Orientation, also known as O-week, is a welcoming period between Aug. 21 to Aug. 25 for new members of the Cornell community, where students can meet one another and get to know Cornell’s campus and culture. 

This year, approximately 250 events are planned for incoming students. Participants choose their own schedule through the New Student Orientation website — selecting optional events such as tours, showcases and opportunities to socialize, alongside required college and University programs.

The orientation steering committee, in charge of planning and coordinating orientation events, has been planning for the fall semester since January. The group originally anticipated a hybrid model but shifted plans after the University gave them the green light to hold an in-person orientation, said steering committee co-chairs La’Treil Jackson ’22 and Jennifer Grell ’22.

Grell said last year’s Zoom orientation events had low turnout. Now, even with the indoor mask mandate and social distancing, she is looking forward to working an in-person O-week with over 4,000 new students. The University moved to allow in-person events mid-March. 

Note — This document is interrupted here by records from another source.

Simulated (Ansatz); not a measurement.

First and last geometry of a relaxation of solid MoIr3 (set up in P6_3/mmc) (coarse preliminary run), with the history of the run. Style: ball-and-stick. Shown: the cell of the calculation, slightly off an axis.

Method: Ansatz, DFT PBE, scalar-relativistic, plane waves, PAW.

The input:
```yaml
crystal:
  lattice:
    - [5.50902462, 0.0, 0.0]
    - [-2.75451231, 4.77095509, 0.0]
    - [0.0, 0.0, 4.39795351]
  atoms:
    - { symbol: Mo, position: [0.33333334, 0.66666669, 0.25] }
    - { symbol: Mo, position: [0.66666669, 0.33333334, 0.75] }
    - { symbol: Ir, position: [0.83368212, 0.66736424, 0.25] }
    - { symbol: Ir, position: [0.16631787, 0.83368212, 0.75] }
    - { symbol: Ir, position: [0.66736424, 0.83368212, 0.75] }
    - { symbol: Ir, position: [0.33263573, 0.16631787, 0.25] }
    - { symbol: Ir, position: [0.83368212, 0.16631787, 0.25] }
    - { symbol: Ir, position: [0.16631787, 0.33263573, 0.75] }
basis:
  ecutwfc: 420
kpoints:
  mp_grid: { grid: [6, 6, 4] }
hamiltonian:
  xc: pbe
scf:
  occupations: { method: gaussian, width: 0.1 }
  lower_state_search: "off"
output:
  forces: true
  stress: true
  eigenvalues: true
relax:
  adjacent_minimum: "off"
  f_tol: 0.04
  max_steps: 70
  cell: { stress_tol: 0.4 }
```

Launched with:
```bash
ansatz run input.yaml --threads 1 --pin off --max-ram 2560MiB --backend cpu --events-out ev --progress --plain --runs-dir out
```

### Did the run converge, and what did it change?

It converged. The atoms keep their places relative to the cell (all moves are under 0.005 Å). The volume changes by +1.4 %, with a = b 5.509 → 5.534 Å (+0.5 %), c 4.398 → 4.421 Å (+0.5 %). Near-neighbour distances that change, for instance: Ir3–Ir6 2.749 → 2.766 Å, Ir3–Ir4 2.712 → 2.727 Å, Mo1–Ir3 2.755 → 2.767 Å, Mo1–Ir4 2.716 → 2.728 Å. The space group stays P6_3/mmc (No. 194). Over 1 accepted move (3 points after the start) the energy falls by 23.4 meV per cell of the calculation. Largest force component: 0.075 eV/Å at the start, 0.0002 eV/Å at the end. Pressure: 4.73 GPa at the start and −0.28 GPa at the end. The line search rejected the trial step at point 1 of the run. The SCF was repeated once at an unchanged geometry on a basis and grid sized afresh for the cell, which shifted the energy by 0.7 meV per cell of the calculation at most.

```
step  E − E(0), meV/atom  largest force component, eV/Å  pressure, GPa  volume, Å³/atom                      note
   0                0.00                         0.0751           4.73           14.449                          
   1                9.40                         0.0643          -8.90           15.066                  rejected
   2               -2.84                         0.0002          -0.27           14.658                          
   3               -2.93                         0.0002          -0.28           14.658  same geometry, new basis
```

“This is my third orientation as an orientation volunteer of some kind. And it’ll be the only one that’s ever been in person. The other two have been on Zoom,” Grell said. “I’m really excited to see what in-person programming is like from the back end of it.”

This year, the committee reshaped its model of the orientation leader groups — cohorts of anywhere from 10 to 25 students led by an OL. Previously, the groups were split between new students and transfers and divided by college. The committee decided to mix students from different colleges so they can learn more about the University more broadly.

“We decided to take the academic element out of it, and use orientation and your orientation group as a way to meet students from other colleges and leave the academic portion up to the academic colleges and advisers,” Grell said. 

Jackson and Grell said recruiting orientation leaders was not easy this year, ultimately leaving them short staffed. While the chairs do not usually ask members of the committee to become OLs, they encouraged “all hands of deck.”

“I think the Class of 2024 didn’t feel inspired to become orientation leaders just because they had a poor experience on Zoom,” Grell said. “We completely understand that, and hopefully in the future we can make up for it.” 

Jackson said that it is out of the committee’s hands to do programming for the Class of 2024 and other remote students who had an online orientation, there will be other University-sponsored programming for incoming sophomores.

The Class of 2024 has been invited to the New Student Convocation on Aug. 25, where President Martha Pollack will give an official welcome to both the Class of 2025 and the Class of 2024 at Schoellkopf Field. The University has also planned a Class of 2024 meet-up before the Homecoming fireworks at Lynah Lot. 

The College of Arts and Sciences is hosting a welcome hub for all class years in Klarman Hall from Aug. 19 to Aug. 21, and the School of Hotel Administration is hosting a welcome back event at Peter Plaza at the Statler Hotel.